In Alexandria, our author encounters three violent incidents in as many days. Witnessing such crimes prior to the 2011 Egyptian Revolution was so rare, it is no wonder that security was on voters’ minds.
Anxiety stood in line as well to cast its vote in the second largest city of Alexandria. One week before our historic presidential elections, I am exiting the Bibliotheca Alexandrina, and I see a man wrestled to the ground after an attempted extortion from a woman he carjacked weeks earlier: a sting operation by her relatives. In the Sidi Gaber suburb, early afternoon, I am in a taxi and ahead of me, I see a man clinging to the outside of his stolen car’s window as it speeds off. He is dragged some 30 metres before falling and severely cutting his face. While walking in Cleopatra Hamamat, I encounter another man with a bleeding face, this time slashed with a razor blade in front of his mother, following a dispute.
These three incidents occur in the space of as many days.
Witnessing such crimes prior to the 2011 Egyptian Revolution was so rare, it is no wonder that security was on voters’ minds.
Alexandrians are somewhat divided over whether it is lax security or - a widespread view - deliberate orchestration by the Supreme Council of the Armed Forces (SCAF) and Felul (regime remnants) to make Egyptians desire Mubarak-esque authoritarian “stability”. Circumstantial evidence may support the latter, yet the problem goes deeper into the collective public psyche.
One of the fruits of the revolution was that it dismantled the traditional fear of authority. Despite SCAF’s warnings, arrests, imprisonment, torture and even killings – Egyptians still braved it out to protest, strike, and conduct sit-ins.
Yet the flip-side is that criminals have also lost their fear of authority.
This is compounded by a demoralised police force that is still recuperating from the revolutionary backlash, public hatred, and the corrupt practices of their superiors.
It is also a question of resource overstretch. One police officer tells me, “Before the revolution, one officer could attend to a case. Now a group of officers have to attend to protect each other.” When a prisoner convoy drives by us, he remarks: “There are six police cars to guard that one prison van: before you only needed one car to do that”.
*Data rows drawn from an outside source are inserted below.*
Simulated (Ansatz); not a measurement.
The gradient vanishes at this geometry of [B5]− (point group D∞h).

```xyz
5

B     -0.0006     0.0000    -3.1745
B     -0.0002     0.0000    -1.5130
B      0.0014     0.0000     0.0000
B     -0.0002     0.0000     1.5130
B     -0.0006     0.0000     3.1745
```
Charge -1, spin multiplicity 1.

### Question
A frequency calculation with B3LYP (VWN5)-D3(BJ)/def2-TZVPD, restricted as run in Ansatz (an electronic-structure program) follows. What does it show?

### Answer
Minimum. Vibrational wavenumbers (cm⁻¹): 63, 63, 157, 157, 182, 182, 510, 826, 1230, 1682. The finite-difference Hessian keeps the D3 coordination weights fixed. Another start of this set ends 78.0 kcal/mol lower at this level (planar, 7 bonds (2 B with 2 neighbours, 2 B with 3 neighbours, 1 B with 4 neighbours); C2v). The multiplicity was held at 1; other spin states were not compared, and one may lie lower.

At times, the perpetrators do not seem to resemble their roughneck pre-revolutionary forebears. In the case of the Bibliotheca incident, it turned out he has never had any kind of previous criminal record – opportunism is a new night rider.
The second anniversary of Khalid Saeed’s death (the Alexandrian victim of police brutality on 6 June 2010 that helped spark the revolution) is approaching, with the backdrop of the revolution day, 25 January – which is also, no coincidence, police day – a reminder that presidential candidates’ talk of reforming the interior ministry and police force needs to be followed through once in office.
A running joke goes like this: The annual police recruiting day attracted hundreds of people outside the main Cairo police station. The police chief came out and stated through the loudspeaker – “Those who can read and write, go stand on the right side, and those who cannot read and write, go and stand on the left side.” The chief waited while the people moved to the left and right. He then announces, “Everyone still in the middle, greetings and welcome to the Egyptian Police Force.”
The upcoming president needs to get this right, otherwise, who knows, it could be him clinging to the window of the stolen presidential limousine.